FluidAudio/Documentation/API.md

# API Reference

Primary public APIs for FluidAudio components. See inline doc comments for complete details.

**Components:**
- [Common Patterns](#common-patterns)
- [Diarization](#diarization)
- [Voice Activity Detection](#voice-activity-detection)
- [Automatic Speech Recognition](#automatic-speech-recognition)
- [Text-to-Speech](#text-to-speech)

## Common Patterns

**Audio Format:** All modules expect 16kHz mono Float32 audio samples. Use `FluidAudio.AudioConverter` to convert `AVAudioPCMBuffer` or files to 16kHz mono for both CLI and library paths.

**Model Registry:** Models auto-download from HuggingFace by default. Customize the registry URL using:
- `ModelRegistry.baseURL` (programmatic) - recommended for apps
- `REGISTRY_URL` or `MODEL_REGISTRY_URL` environment variables - recommended for CLI/testing
- Priority order: programmatic override → env vars → default (HuggingFace)

**Proxy Configuration:** If behind a corporate firewall, set the `https_proxy` (or `http_proxy`) environment variable. Both registry URL and proxy configuration are centralized in `ModelRegistry`.

**Error Handling:** All async methods throw descriptive errors. Use proper error handling in production code.

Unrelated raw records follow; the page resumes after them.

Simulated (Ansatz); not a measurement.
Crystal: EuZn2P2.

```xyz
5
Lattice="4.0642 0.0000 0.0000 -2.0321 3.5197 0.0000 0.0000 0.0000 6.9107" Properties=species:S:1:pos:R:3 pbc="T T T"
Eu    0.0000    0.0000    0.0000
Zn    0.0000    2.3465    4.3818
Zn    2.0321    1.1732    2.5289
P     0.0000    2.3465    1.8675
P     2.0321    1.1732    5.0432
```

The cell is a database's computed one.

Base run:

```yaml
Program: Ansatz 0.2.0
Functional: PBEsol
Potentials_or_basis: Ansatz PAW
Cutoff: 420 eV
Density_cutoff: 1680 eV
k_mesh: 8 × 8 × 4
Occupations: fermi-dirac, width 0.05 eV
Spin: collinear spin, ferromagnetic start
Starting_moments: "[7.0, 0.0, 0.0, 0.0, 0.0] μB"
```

**Thread Safety:** All managers are thread-safe and can be used concurrently across different queues.

## Diarization

### DiarizerManager
Main class for speaker diarization and "who spoke when" analysis.

**Key Methods:**
- `performCompleteDiarization(_:sampleRate:) throws -> DiarizationResult`
  - Process complete audio file and return speaker segments
  - Parameters: `RandomAccessCollection<Float>` audio samples, sample rate (default: 16000)
  - Returns: `DiarizerResult` with speaker segments and timing
- `validateAudio(_:) throws -> AudioValidationResult`
  - Validate audio quality, length, and format requirements

**Configuration:**
- `DiarizerConfig`: Clustering threshold, minimum durations, activity thresholds
- Optimal threshold: 0.7 (17.7% DER on AMI dataset)

### OfflineDiarizerManager
Full batch pipeline that mirrors the pyannote/Core ML exporter (powerset segmentation + VBx clustering).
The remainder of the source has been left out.